We’ve all been stuck with a boss that has made work severely unbearable at some point in our professional careers.

Wouldn’t it be great if somebody could drag their jerky boss by the necktie, throw them out of a glass window, and be revered as the office hero? Of course in reality we’d be confronted with a life sentence in prison, but if anyone ever had a boss as wicked as the ones in Seth Gordon’s sharp new comedy, “Horrible Bosses,” then murder would be justified.

Jason Bateman’s Nick, Charlie Day’s Dale, and Jason Sudeikis’ Kurt have the misfortune of working for the three worst employers imaginable. After a drunken night of complaining, they decide that their lives would be easier if their bosses were to go away forever. They hire a murder consultant played a tattoo-covered Jamie Foxx. He advises them to take a page from Alfred Hitchcock’s “Strangers on a Train,” or better yet Danny DeVito’s “Throw Momma from the Train,” and kill each other’s bosses.

The problem is that these guys are every bit as incompetent as the criminals you’d see in a Coen Brother’s dark comedy.

Kevin Spacey is dead-on as Nick’s boss, Dave Harken, a manipulative bully that makes Bill Lumbergh look like a saint. He treats his wife, played by Julie Bowen, and his employees like possessions.

After promising Nick a big promotion, he decides to take the job himself, increasing his salary and the size of his office. Spacey does a perfect job at making his character completely unlikable and at the same time entertaining to watch.

That’s more than I can say about John Malkovich’s boss in “Transformers: Dark of the Moon,” who is easily among the most annoying characters of the year.

Jennifer Aniston is much funnier here than in the lamebrain romantic comedies she typically limits herself to. She plays Dale’s boss, a slutty dentist who is constantly making unwanted sexual advances towards her assistant.

When she finds out that Dale is engaged, she tries to blackmail him into sleeping with her. Aniston has perfect comedic timing as a woman who might seem like the best boss ever to a horny single man, but get on her bad side and she’ll become your worse nightmare.

It just goes to show that it’s always better to take a supporting performance in a good movie rather than being the lead in a god-awful one like “The Bounty Hunter” or “Just Go With It.”

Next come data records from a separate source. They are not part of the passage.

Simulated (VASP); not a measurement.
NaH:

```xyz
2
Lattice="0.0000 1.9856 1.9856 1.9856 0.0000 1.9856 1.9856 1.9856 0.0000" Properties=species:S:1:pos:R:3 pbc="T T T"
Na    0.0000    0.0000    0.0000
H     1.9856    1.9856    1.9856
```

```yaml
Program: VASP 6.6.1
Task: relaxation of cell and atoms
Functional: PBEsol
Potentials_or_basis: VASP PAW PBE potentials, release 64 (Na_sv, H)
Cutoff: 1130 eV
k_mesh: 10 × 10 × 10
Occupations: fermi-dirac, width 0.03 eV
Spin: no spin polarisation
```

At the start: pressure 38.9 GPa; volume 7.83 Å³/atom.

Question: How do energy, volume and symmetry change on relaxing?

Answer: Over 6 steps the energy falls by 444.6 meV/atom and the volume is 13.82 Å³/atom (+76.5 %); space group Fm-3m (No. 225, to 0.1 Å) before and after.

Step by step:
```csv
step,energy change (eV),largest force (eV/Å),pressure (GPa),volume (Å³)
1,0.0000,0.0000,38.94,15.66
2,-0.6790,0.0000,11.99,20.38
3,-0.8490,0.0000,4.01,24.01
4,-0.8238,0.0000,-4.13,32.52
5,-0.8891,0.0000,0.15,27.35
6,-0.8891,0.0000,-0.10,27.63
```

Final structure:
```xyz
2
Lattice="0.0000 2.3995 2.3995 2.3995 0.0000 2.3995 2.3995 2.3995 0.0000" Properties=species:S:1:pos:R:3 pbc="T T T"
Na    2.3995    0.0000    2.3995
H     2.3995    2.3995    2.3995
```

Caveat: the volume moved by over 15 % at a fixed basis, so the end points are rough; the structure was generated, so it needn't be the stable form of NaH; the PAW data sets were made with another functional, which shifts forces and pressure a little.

Finally there’s Kurt’s boss, Bobby Pellitt, a balding cokehead played by an unrecognizable Colin Farrell.

Upon inspecting Bobby’s house composed of a foosball table and shag carpeting, the guys describe the pad as a “Douchebag Museum.” Also good here is Ioan Gruffudd as a man who specializes in Wetwork. I’ll leave it to you to figure out what Wetwork is.

The screenplay by John Fracis Daley and Jonathan Goldstein is surprisingly well-crafted and leads up to a monumentally hilarious conclusion where all the plot points conveniently blend together.

You might not buy everything that happens in “Horrible Bosses,” but who cares? The movie is funny and that’s all that really matters.

Much of the film’s success can he attributed from the winning chemistry between Bateman, Day, and Sudeikis.

“Horrible Bosses” might not make half of what “The Hangover: Part II” grossed, but I guarantee that audiences will have a better time at this buddy comedy than at they did at that money vacuum.